Well done Geoffrey, University College School, London for this excellent solution.

This problem is actually remarkably straightforward. A little bit of algebra is all that is needed.

Let x and y each denote 1 of the 2 numbers to be multiplied together.

The layout of the grids in the question then corresponds to:

x | ( 10 - x ) |

y | ( 10 - y ) |

The 4 ways of calculating the left hand digit are expressed algebraically as follows:

- x + y - 10
- 10 - [ ( 10 - x ) + ( 10 - y ) ] = 10 - ( 20 - x - y ) = x + y - 10
- x - ( 10 - y ) = x + y - 10
- y - ( 10 - x ) = x + y - 10

All 4 ways are algebraically equivalent, so this is why they give the same answer.

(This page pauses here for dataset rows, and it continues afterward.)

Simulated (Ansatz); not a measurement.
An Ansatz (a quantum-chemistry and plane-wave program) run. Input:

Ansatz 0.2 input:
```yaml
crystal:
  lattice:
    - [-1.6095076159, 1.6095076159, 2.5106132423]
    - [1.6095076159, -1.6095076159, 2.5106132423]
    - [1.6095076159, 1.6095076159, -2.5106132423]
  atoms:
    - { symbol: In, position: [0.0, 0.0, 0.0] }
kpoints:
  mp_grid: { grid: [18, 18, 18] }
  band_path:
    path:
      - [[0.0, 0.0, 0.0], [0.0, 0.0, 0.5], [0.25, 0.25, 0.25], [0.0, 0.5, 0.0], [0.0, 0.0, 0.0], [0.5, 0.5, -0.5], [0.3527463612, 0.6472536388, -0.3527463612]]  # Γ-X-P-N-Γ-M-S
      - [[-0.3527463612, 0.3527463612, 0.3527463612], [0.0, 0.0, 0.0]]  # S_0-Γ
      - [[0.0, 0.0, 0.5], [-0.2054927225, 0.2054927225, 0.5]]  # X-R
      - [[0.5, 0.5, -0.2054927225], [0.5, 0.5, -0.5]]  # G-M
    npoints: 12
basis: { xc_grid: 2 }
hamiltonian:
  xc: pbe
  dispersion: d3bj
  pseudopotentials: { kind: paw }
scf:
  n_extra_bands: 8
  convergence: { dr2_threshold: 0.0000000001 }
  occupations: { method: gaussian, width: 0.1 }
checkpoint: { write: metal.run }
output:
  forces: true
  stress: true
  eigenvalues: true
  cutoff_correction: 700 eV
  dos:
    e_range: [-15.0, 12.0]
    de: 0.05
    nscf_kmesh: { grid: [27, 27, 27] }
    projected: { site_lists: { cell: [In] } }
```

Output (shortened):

To explain why the Vedic Sutra works, we run through the whole method algebraically.

The right hand digit is ( 10 - x ) * ( 10 - y ).

The left hand digit is ( x + y - 10 ). We should remember that this
is the tens digit and multiply by 10 before summing both sides.

10 * ( x + y - 10 ) + ( 10 - x ) * ( 10 - y )

= 10x + 10y - 100 + 100 - 10x - 10y + xy

= xy

Using the Vedic Sutra, we get the result xy, which is indeed the product of x and y.